In this article we explain the process of divorce in simple terms.
Today in Australia a court does not consider why the marriage ended. The only ground for divorce is that the marriage has broken down irretrievably. That is, there is no reasonable likelihood that the parties will get back together.
To be eligible to file an application for divorce, the parties must have been separated for at least 12 months.
If the parties separated but remained living under the same roof for any period of time (or are currently living under the one roof), there are further requirements that the Court will consider. You will need to provide additional evidence to prove that there has been a change in the marriage.
Married less than 2 years?
Parties married less than two years who want to divorce must attend counselling with a family counsellor or nominated counsellor to discuss the possibility of reconciliation with their spouse before applying for a divorce. A copy of the counselling certificate will need to be filed with the application.
Applying for a divorce
To apply for a divorce the parties must first satisfy the court that they have a valid marriage. A marriage certificate, with a sworn translation into English (if necessary) is needed. If no marriage certificate is available, the court may require the applicant to provide some alternate evidence of the marriage prior to granting divorce.
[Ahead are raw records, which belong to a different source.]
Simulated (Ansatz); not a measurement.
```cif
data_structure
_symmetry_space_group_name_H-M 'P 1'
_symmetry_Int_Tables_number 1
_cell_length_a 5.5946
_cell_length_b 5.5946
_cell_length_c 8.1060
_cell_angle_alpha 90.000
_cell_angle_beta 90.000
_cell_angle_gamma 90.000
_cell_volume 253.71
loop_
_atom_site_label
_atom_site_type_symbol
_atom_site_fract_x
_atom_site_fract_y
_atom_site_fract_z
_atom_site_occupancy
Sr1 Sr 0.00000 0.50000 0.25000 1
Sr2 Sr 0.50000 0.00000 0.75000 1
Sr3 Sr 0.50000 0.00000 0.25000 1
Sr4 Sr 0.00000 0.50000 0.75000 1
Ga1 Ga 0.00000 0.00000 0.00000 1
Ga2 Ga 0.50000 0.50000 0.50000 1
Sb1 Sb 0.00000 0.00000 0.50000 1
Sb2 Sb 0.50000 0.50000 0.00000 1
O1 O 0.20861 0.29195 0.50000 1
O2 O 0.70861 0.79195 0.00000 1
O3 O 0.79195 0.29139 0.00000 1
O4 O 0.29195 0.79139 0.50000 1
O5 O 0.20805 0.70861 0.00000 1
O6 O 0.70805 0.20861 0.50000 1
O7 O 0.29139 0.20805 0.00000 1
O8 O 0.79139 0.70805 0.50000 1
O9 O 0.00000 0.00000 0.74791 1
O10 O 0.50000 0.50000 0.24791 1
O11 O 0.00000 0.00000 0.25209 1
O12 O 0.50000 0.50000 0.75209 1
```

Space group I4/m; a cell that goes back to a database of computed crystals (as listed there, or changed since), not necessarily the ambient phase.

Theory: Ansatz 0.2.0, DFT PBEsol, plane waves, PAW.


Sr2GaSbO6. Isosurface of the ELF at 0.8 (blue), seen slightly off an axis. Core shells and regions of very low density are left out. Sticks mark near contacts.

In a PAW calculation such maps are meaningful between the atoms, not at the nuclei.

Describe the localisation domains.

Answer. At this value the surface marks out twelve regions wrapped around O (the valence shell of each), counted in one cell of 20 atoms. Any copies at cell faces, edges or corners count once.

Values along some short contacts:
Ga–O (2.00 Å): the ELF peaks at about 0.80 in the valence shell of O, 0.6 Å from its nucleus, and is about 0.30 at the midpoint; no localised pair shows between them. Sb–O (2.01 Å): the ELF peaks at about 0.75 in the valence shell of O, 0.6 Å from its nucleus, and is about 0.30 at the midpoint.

A person can apply for a divorce in Australia if either party regards Australia as their home and intends to live in Australia indefinitely, or they are an Australian citizen by birth, descent or by grant of Australian citizenship, or ordinarily live in Australia and have done so for 12 months immediately before filing for divorce.
Proper arrangements for any children of the marriage
The court will not grant a divorce in Australia unless it is satisfied that appropriate arrangements for any children are in place. That does not mean those arrangements are formal, nor does it mean that there is no dispute, but rather that at the time of the divorce hearing, the children are being appropriately cared and provided for.
The divorce hearing
As mentioned above the only ground for divorce is that the marriage has broken down irretrievably and there is no reasonable likelihood that the parties resuming married life.
There are circumstances where the parties do not need to attend Court. The party applying for a divorce must attend the divorce hearing where they made the Application for divorce themselves and/or where they have children who are under 18 years of age.
If the parties do not have children under 18, or if they made a joint Application for divorce, they can both choose not to attend your divorce hearing.
A party can only oppose the divorce where there is a dispute about whether the parties have been separated for 12 months, or the Court does not have jurisdiction.
Divorce hearings are generally quite brief and are usually conducted by a Registrar of the Court. The Registrar may ask the applicant questions about the information in Application or about the service of the Application on the other party.
Where young children are involved, the Registrar may ask about arrangements for the children, such as which parent they live with, how often they spend time with the other parent and how they are financially supported.
If the Registrar is satisfied that the grounds for divorce have been established and that the Application has been properly served on the other party (if your Application was not made jointly), the Court will grant the divorce.
The divorce order will become final one month and one day from the date of the hearing, at which time a Divorce Order will be sent to you and your former spouse (if they have provided their address).
It is important to note that the granting of a divorce does not decide issues about property and maintenance or parenting arrangements for the children.
If parties want to make arrangements about these issues they can make an agreement with their spouse and file it with a court, or seek orders from a court if they cannot reach an agreement.
If you want to apply for maintenance for yourself or a division of property, you must file a separate application within 12 months of the date the divorce becomes final. Otherwise, you will need the Court’s permission to apply.
For people wanting to remarry they should not plan to remarry until the divorce order is finalised. In most cases, this is one month and one day after the divorce hearing. But do not assume the divorce will be granted at the first court hearing as there may be additional evidence required.
You may, however, complete and lodge a Notice of Intended Marriage with an authorised celebrant before the divorce order is finalised. You must lodge the Notice with an authorised marriage celebrant at least one month before the date the marriage is solemnised, The authorised celebrant must sight a copy of the divorce order before the wedding can take place.
How much does it cost?
The current filing fee for an application for divorce is $865.00.